This research is commissioned by ADDX in collaboration with LightStream Research, an insight provider on Smart Karma.
The buying and selling of securities has not fundamentally changed since the 1970s when the electronic trading revolution happened. Transactions remain expensive. In an age when email and money is moved around the world at the speed of light, the settlement of security trades still requires two working days. But blockchain looks set to overturn the status quo.
The technology that is bringing sweeping change to areas such as cryptocurrencies, trade finance, central bank monetary policy and healthcare can be applied to stocks too. Also known as distributed ledger technology, blockchain has the potential to correct many inefficiencies inherent to the journey taken when securities are passed from one owner to another. Stock exchanges from the US to Australia are now actively studying how blockchain can transform their businesses.

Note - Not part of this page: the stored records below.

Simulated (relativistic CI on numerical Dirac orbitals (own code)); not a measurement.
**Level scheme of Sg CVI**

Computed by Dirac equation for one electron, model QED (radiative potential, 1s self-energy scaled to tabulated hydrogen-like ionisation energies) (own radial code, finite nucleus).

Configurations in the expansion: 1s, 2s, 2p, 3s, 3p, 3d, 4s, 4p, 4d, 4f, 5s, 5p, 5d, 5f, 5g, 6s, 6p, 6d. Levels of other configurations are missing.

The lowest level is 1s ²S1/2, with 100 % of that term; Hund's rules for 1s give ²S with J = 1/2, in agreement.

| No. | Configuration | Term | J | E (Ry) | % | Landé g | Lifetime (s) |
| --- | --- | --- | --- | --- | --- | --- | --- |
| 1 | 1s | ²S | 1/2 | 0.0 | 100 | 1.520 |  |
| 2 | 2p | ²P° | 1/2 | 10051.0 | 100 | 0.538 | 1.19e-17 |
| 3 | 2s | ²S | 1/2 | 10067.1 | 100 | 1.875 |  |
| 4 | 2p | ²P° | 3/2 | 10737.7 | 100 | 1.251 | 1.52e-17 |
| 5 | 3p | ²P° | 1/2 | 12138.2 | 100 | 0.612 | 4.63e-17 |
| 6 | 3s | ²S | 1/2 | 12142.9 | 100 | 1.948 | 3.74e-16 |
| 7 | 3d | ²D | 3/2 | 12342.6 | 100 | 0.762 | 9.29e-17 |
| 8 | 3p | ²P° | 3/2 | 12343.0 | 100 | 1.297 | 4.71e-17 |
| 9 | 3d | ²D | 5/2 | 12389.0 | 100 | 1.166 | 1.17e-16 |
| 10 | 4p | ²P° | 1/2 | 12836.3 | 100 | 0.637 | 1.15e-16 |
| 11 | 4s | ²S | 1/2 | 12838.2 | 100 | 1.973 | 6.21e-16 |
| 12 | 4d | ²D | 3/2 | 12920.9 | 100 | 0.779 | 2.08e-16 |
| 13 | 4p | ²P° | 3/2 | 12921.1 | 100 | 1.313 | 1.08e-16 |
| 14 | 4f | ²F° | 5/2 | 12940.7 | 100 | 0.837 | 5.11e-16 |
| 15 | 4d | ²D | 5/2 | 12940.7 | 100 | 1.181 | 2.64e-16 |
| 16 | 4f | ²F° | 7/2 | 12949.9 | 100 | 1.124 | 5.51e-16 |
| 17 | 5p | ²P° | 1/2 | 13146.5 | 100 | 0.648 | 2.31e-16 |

Driving this burgeoning interest is the potential to improve the speed, reliability and cost-efficiency associated with back-end processes when stocks are bought and sold – such as custody, settlement and regulatory compliance. The blockchain records all relevant information in a single space, with ownership records and transactions updated in real time on one ledger. This drastically reduces the need for intermediaries. Smart contracts, a key feature of blockchain technology, can also automate other asset-servicing actions such as dividend payments.
As the benefits of adopting blockchain become clearer over time, stock exchanges must decide what they should do with their legacy systems. A clear understanding of the steps needed for the transition will help them see the shift as not only beneficial but also feasible.
Reducing the Need for Intermediaries
The process of buying, selling and servicing securities involves many intermediaries – including brokers, depositories, banks, clearing firms and paying agents. These third parties continue to be needed because the trading process is modelled after that of a bygone era when securities were paper-based and much of the work enabling trades was manual. Over time, small improvements have been made and parts of the process have been digitised. But without a structural shift, each trade still triggers a set of back-end actions that are fragmented, not integrated.
Intermediaries add to transaction cost, risk and time. They represent a deadweight loss to buyers and sellers of securities, drawing down on resources without offering real value in return. Using blockchain technology, there is an opportunity to bypass a number of these intermediaries, making each transaction more efficient. For example, custody services look very different for blockchain-based securities, as assets are effectively custodised on the digital network in a way that is secure and can be verified by the relevant parties.
Not all intermediaries will be disrupted – those that remain likely perform services not easily replaceable by technology. One example is investment advice. Blockchain-powered platforms are typically not designed to provide personalised portfolio advice.
Better, Faster and Cheaper Trading
In an age when sending an email or transferring money has become instant, securities trading is still surprisingly slow, with settlements usually taking two or more working days. This is in no small part due to the many intermediaries involved and the fact that their information systems are not able to resolve in real-time the “Delivery versus Payment” problem – that is, determining whether one party has brought the right amount of securities to a transaction (delivery), while the other party has brought sufficient funds to purchase those securities (payment).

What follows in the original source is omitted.